‘If you cannot measure it, it is not worth doing’.


‘If you cannot measure it, it is not worth doing’. The statement in the light of managing change and innovation



1.      INTRODUCTION:

We are in a time of substantial economic, technological and organisational changes with several uncertainties. Latest and ongoing technological reforms have been improving our work environment by increasing our productivity, decreasing the risks of on job accidents or mistakes, and reducing the physical effort required on normal jobs which will allow workers to perform smarter and more effectively; potentially increasing their job satisfaction. These revolutionary change are normal part of life. Change is essential, fascinated, scared and excited but important to plan, measure and evaluate it.

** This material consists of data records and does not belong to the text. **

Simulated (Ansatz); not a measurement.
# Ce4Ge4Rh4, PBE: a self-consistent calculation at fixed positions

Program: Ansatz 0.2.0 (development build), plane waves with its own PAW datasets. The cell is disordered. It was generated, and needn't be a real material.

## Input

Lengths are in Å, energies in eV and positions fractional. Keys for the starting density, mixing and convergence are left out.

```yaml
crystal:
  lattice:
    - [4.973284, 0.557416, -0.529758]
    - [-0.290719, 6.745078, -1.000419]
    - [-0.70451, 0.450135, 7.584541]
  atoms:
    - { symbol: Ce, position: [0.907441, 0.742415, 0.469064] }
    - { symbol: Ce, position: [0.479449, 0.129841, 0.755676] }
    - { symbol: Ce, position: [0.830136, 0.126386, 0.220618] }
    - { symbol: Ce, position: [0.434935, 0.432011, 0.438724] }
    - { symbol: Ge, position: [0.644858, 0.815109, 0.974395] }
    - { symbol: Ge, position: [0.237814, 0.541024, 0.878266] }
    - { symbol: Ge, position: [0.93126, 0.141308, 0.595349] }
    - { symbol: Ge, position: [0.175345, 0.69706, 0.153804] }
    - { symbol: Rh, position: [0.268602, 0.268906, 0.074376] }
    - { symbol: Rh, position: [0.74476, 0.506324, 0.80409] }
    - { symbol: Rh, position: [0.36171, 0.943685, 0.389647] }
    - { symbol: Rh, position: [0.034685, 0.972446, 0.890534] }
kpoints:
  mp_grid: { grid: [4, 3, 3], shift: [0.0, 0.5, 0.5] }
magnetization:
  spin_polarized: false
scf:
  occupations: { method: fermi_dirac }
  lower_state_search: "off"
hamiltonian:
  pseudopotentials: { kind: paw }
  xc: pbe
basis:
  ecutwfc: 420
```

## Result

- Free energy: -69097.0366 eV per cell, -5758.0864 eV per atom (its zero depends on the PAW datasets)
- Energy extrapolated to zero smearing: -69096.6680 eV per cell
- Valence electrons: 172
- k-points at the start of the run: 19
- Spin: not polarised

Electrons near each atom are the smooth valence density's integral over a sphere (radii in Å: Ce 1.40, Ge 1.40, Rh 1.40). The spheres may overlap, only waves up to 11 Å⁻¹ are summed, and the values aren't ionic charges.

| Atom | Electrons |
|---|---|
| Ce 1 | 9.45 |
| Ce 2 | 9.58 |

In this modern world, key success factors for change are ‘measuring’ and ‘evaluating’ the change. Measuring change is extremely important. There is a saying, ‘what gets measured gets done’. Unfortunately, we are not very good at measuring actual innovation amongst firms precisely and accurately. We mainly rely on Gross Domestic Product (GDP) growth rate to indicate the expansion of innovation and its impact on our well-being through human development index (HDI). To develop an improved alternative measurement tool for innovation, it requires vital data availability augmented with smart thinking about appropriate ways to conceptualise new statistics. But still important is how managers, leaders and owners measure change in their organisations?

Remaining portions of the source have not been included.